Guam – The Record of Decision has been signed. This marks the beginning of the military buildup on Guam. Although it was signed there are still some loose ends. For example DOD is holding off on it’s plans to use Pagat as a firing range complex.
Joint Guam Program Office Forward Executive Director David Bice called this a day of unprecedented opportunity for the people of Guam, but he also noted that the move of marines to Guam is far from done. “The record of decision is really a transition point” said Bice.
Now that the ROD is signed they will begin looking at awarding some contracts but most of the work probably won’t begin until 2011. One project that has been put on hold indefinitely is the military’s plans to put a firing range complex along Rt. 15 and in the Pagat area. “It is a preferred alternative,” said Bice but he added that the final decision on whether or not this area will be used as a firing range complex will have to wait until the consultation that is required under the section 106 process is complete.

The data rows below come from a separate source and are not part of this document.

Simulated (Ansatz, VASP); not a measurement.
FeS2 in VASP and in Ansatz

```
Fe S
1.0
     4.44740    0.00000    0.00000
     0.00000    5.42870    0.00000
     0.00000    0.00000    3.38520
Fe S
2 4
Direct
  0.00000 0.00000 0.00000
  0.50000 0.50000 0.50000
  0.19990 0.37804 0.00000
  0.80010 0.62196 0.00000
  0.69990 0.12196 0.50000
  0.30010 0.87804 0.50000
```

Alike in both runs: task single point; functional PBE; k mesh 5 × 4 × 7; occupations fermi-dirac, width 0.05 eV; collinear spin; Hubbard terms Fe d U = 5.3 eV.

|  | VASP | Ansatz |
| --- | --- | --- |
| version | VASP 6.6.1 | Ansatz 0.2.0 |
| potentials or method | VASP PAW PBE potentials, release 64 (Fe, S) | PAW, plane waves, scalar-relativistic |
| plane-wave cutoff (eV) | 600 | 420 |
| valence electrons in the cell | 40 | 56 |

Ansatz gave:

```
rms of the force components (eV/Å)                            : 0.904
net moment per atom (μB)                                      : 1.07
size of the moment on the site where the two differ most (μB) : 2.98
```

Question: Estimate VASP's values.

This section 106 process falls under the National Historic Preservation Act or NHPA. The act requires that DOD consult with the Guam State Historic Preservation Office before construction. This is to ensure that they prevent or limit the damage done to historic artifacts and properties. DOD can do this either through a case by case process or through an all encompassing programmatic agreement. As you may recall Guam SHPO Lynda Aguon told PNC news she felt pressured to sign off on the agreement. In an interview last week Bice said that the programmatic agreement needed to be signed before the Record of Decision was signed. Guam SHPO hasn’t signed off and now Pagat has been pulled from the Record of Decision.
While the record of decision has been signed the military has yet to firm up it’s commitments from the government of japan to fund $740 million dollars for Guam’s infrastructure particularly waste-water drinking water, and power. Bice however is confident that this will happen soon. In the record of decision DOD also affirms it’s promise to create a Civilian Military Coordination Council or CMCC to control the pace of the buildup so that the island doesn’t outgrow it’s infrastructure. This CMCC must be formed 30 days from today. It will be co-chaired by the military and Gov Guam. Guam’s governor will be tasked with appointing Gov Guam members. The CMCC however will not have any real power to mandate anything. “There are no new regulatory powers,” said Bice in reference to the CMCC. According to Bice the CMCC will instead be able to make recommendations.
Bice remained confident today that DOD would be able to conduct the buildup in a way that is beneficial to both the civilian community and the military community.